Overview
The bound_ne() function computes partial identification bounds by evaluating compatibility across a 4-dimensional parameter space (sn0, sp0, ψ_sn, ψ_sp). This vignette describes 6 advanced grid search algorithms that dramatically reduce computation time while maintaining accuracy.
Key insight: These methods reduce evaluations by 90-99% compared to exhaustive grid search, enabling practical analysis with large grids.
The Computational Challenge
Exponential Complexity
With a regular grid approach:
- 4 dimensions: sn0, sp0, ψ_sn, ψ_sp
- Grid resolution:
n_grid points per dimension
- Total evaluations: n_grid4
Examples:
This exponential growth makes fine-grained grids (n_grid ≥ 50) impractical with exhaustive search.
The Solution: Smart Sampling
Instead of evaluating all n_grid4 points, advanced algorithms sample strategically:
- Space-filling designs (LHS, Sobol): Ensure coverage with fewer points
- Adaptive refinement: Focus on compatible regions
- Boundary search: Find edges efficiently
- Auto-selection: Choose best method automatically
Available Grid Methods
1. Latin Hypercube Sampling ("lhs") ⭐ DEFAULT
What it is: A space-filling experimental design that ensures uniform coverage across all dimensions.

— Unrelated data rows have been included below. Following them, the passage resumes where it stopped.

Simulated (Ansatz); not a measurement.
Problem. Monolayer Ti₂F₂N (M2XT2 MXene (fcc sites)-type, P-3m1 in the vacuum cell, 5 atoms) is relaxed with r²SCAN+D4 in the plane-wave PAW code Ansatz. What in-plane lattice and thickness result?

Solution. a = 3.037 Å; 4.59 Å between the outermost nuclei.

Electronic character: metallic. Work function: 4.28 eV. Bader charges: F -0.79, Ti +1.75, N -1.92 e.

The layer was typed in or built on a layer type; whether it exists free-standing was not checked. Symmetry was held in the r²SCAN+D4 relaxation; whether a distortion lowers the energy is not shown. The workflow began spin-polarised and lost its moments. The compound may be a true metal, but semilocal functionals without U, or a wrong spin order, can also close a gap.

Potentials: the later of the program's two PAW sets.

How it works: 1. Divide each parameter range into N equal intervals 2. Sample once from each interval (guaranteed coverage) 3. Randomly permute assignments across dimensions 4. Result: N well-distributed points in 4D space
Performance:
When to use: - Default choice for most analyses - Exploratory data analysis - Large grids (n_grid ≥ 20) - Need broad parameter space coverage
Example:
# Default: LHS is used automatically
bounds <- bound_ne(
data = data,
exposure = "A_star",
mediator = "M",
outcome = "Y",
confounders = c("C1", "C2"),
misclassified_variable = "exposure",
sensitivity_region = sens_region,
n_grid = 50 # LHS evaluates ~2,500 points instead of 6.25M
)
2. Regular Grid ("regular")
What it is: Exhaustive evaluation of all n_grid4 combinations.
Performance:
- Evaluations: n_grid4 (always)
- Speed: Baseline (1x)
- Accuracy: Exact min/max over grid
When to use:
- Publication-quality results requiring exact bounds
- Small grids (n_grid ≤ 10) where speed is acceptable
- When computational budget allows
- Critical policy decisions
Example:
# Exact bounds (slow for large grids)
bounds_exact <- bound_ne(
...,
n_grid = 10,
grid_method = "regular" # 10,000 evaluations
)
3. Sobol Sequences ("sobol")
What it is: Low-discrepancy quasi-random sequences ensuring even coverage.
How it differs from LHS: - Deterministic (no random seed needed) - Better uniformity in high dimensions - Slightly better coverage for >4 dimensions
Performance: - Evaluations: sqrt(n_grid4) (same as LHS) - Speed: 50-100x faster than regular - Accuracy: Similar to LHS
When to use: - High-dimensional extensions (future features) - Need reproducibility without setting seed - Sparse compatible regions
Example:
bounds_sobol <- bound_ne(
...,
n_grid = 50,
grid_method = "sobol"
)
4. Adaptive Grid ("adaptive")
What it is: Two-stage coarse-to-fine refinement.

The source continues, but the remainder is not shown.